Employee Engagement Communications
Do you find value in being connected with your employees and hearing from them? You should.
A 2015 study shows that top executives like “CEOs can act as Chief Engagement Officers”, and through direct interactions – on social media or otherwise – empower their people and shape the culture and climate of the organization. CEOs who make the effort to communicate consistently and effectively with their employees are perceived to be more credible and transformative leaders, and employees are willing to walk the extra mile for these trusted leaders.
If you want to engage and energize your people, I will architect employee engagement solutions & platforms that keep you connected with your teams in meaningful ways.
A large company was in financial distress and their long-time CEO resigned. The incoming CEO wanted to eschew the staid All Hands / Townhall meetings and wanted some ideas on how to engage employees in an ongoing dialogue.
Skew the Dynamic – To make All Hands / Townhall participative, invite employees to answer questions, instead of asking these. Make a five-minute presentation about your biggest challenge, and ask the employees how they want to solve it. This can also be done as breakout groups
Time Turner – Instead of opening All Hands / Townhall meetings with presentations, start with Q&A session – 80% of the time focused on Q&A, 20% at the end on a presentation by the CEO
Challenge The Team – Have the CEO drop in to staff meetings of 40-50 people, make a five minute presentation on the strategic direction or the organization and how the stakeholders think the organization is performing, and then challenge the employees to solve 1-2 top care-abouts
Breakfast Meets – Once a week, CEO eats breakfast with a team (each week a different team). Can be scaled across sites/geographies if you have volunteers in different locations
CEO Hotline – This is a chaotic time, one in which employees hear tons of rumors and so, have questions. Set up an open hotline with the CEO to address these. This can be done one day in the month, for an hour long online chat. Employees can ask anything they desire. For this to be successful, you will need to publish a schedule in advance and follow up with emails + Internal TV reminders
Personal Branding for Leaders
Every leader has a personal brand, largely built on the strength of our communication style and skills. It is up to us to discover, define and sharpen our own brand by tweaking our communication. Do you need help to take control of your personal brand?

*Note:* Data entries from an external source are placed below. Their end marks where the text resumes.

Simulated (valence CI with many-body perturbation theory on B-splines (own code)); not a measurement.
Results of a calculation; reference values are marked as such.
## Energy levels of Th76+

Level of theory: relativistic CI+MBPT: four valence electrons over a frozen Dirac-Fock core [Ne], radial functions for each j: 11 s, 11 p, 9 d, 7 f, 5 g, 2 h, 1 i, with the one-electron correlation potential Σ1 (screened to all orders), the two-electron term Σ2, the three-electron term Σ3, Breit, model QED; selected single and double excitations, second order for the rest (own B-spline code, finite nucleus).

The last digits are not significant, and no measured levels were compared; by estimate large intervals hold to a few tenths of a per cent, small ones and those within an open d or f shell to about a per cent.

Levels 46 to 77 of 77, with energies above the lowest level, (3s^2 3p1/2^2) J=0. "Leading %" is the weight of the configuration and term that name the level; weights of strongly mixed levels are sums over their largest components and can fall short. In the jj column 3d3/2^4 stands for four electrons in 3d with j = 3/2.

I provide comprehensive one-to-one coaching that will
- assist you in developing a suitable, unique, and consistent communication style compatible with your personality, and leadership style
- help you to discover and define your unique personal brand
- identify platforms and themes that enhance your personal brand
- ghostwrite articles and presentations on your behalf
A CEO needed a story to help thread together a keynote speech for an industry conference. His theme was The Role of Ecosystems in Building the Internet of Things. The problem is that each of the other 12 speakers would pepper their talks with stories about technology and automation and robots transforming our lives. How could I help my speaker to stand out from the clutter?
I decided to go retro and use a story from India’s struggle for freedom. The Sepoy Mutiny of 1857, aka India’s first revolt against British rule, may never have come to fruition if in 1851 the East India Company had not laid the foundation of a railway network in the country. For decades, there had been escalating unrest among various sections of Indian nationalists, but these uprisings had failed to capitalize on each other’s momentum — for lack of communication and coordination.
The 1857 Mutiny began in the barracks at Meerut. The railway network — which connected a few major cities in the northern and central parts of India — enabled news of the uprising to spread. It also allowed for congregation of the various mutiny leaders in a short period of time, and transformed a localized mutiny into India’s first war for independence. This is a perfect parallel for modern day networks and role of ecosystems.
My speaker told the story brilliantly, and the audience related to it instantly. He was nominated the most interesting speaker at a conference that featured far more seasoned presenters. We have received requests to present the same speech on other platforms.